Who should be helped/hurt?
October 12, 2013 Leave a comment
In his book The Open Society and Its Enemies [free pdf 1, 2; Amazon] in Chapter 7 Section I, Karl Popper points out that since Plato most political philosophers have been doing political philosophy wrong. They have been asking the question “Who should rule?” This question presupposes that somebody should rule: somebody should have the final say. But any particular person or group can be mistaken and very often will be mistaken. So instead of asking “who should rule?” we should ask “How institutions can be arranged to stop bad or incompetent rulers from doing too much damage?” Political institutions in liberal democracies go some way to addressing the latter question and they could be improved but there is a related issue that I want to address.
In many political debates, it seems like the main question people want to ask is “who should be helped?” or “who should be hurt?” In the discussion in the wake of the financial crisis many people have been asking who they should lynch in order to prevent another crisis and most of them say that bankers, or short sellers, or some other financial institution should be destroyed or broken up or banned. In the dispute over global warming the mainstream position is that fossil fuel companies are evil and should be destroyed by virtuous environmentalists to help baby seals, polar bears and anyone living near the sea. I could name many other positions like this, but I won’t.
Every one of these positions takes for granted that some people should be helped and others should be hurt, but this is wrong. One problem with this kind of policy is that it involves ignoring the objections of the group who will be hurt or criticisms of the behaviour of those who will be helped. Another is that it almost always involves a cartoon version of morality that obscures the reasons why the group who will be hurt acts the way they do. So when it comes to fossil fuel companies and global warming, people ignore the fact that fossil fuel companies dig up fossil fuels and burn them so that we can have cheap electricity and cars and stuff like that, without which our lives would be a lot worse. By a lot worse I mean you would be dead or would never have been born in the first place because we wouldn’t have clean running water and stuff like that. Likewise, if we just say bankers are stupid or wicked then we can’t understand all of the problems that helped lead to the financial crisis, many of which were a result of actions taken by governments.
The final and most important reason is that there is no reason to think that hurting people is a good thing to do. Any problem can be solved by finding a new way of doing things that everybody prefers to what they were doing originally. We should want to solve problems that way. You might say something like “What if somebody wants something that it is impossible to deliver?” For example, it is not particularly desirable to get rid of fossil fuels in the absence of a better alternative but that’s what many people seem to want. If a person just doesn’t know how useful fossil fuels are then he will change his mind when he finds out. If he thinks that nature is somehow better than humans and if lots of people die it doesn’t matter, then we could point out that only humans can create new explanatory knowledge and so are more significant than the rest of nature. Human beings could spread life beyond the Earth by space travel and preserve it indefinitely, no other species can do that.

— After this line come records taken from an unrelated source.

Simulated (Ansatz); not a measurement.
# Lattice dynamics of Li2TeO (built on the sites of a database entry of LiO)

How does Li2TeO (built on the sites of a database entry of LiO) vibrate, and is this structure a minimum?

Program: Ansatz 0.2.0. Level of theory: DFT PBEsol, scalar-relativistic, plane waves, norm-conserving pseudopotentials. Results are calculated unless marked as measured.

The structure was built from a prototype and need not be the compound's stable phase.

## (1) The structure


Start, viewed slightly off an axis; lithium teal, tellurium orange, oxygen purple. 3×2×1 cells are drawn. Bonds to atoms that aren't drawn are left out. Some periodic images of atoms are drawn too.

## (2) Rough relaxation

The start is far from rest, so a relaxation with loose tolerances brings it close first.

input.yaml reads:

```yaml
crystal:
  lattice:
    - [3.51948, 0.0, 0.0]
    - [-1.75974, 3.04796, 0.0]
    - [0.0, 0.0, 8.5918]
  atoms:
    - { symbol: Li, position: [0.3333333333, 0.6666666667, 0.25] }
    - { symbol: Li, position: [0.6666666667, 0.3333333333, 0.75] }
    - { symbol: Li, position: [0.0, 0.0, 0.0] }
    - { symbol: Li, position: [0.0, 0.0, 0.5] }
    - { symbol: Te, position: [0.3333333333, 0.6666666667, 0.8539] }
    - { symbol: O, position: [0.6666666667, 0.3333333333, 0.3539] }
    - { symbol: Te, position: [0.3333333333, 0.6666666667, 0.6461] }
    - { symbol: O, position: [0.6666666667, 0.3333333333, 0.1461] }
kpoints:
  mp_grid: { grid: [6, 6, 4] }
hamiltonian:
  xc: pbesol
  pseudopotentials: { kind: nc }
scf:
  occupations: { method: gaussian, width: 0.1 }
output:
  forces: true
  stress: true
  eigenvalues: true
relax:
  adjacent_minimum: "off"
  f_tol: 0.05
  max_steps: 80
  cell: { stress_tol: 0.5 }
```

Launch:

But what about really bad people who want to kill other people, like Hamas, who want to kill all the Jews in Israel. The point of countering Hamas is to stop the bad stuff they want to do, and stopping Hamas is just a consequence of that broader goal. It is difficult to see how Hamas could survive abandoning the goal of destroying Israel because it’s not an open, adaptable institution that seeks new ideas. Any organisation that abandoned destroying Israel would be so different from Hamas as it now stands that it would have virtually nothing at all in common with it even if it had the same name. But I don’t really care whether Hamas exists or not.
UPDATE A reader has pointed out something important I didn’t say in the post. It may be rational to adopt a policy even if some group claims they will be hurt by that policy. This is the other side of not deciding policy on the basis of who will be helped or hurt. Slaveowners before the American Civil War claimed they would be hurt by not being allowed to take slaves into the territories. That doesn’t mean it was wrong for Lincoln to say they should be banned from taking slaves into the territories. What is needed is an explanation of what sorts of policies can be adopted even in the face of opposition. The relevant policies are policies that facilitate voluntary cooperation. Stopping the spread of slavery facilitated cooperation in the places to which slavery did not spread in a variety of ways. Black people would be less reluctant to deal with white people if they couldn’t be enslaved. Also, in places where slavery existed its preservation required the suppression of freedom of speech. White people could not talk to black people to teach them to read. People who disagreed with slavery couldn’t be allowed to speak or write partly because they were right and partly because slaveowners feared rebellion. And of course, black people couldn’t be allowed to say what they actually wanted because many would want the slaveowners to leave them alone, or might even want compensation for deprivation of liberty.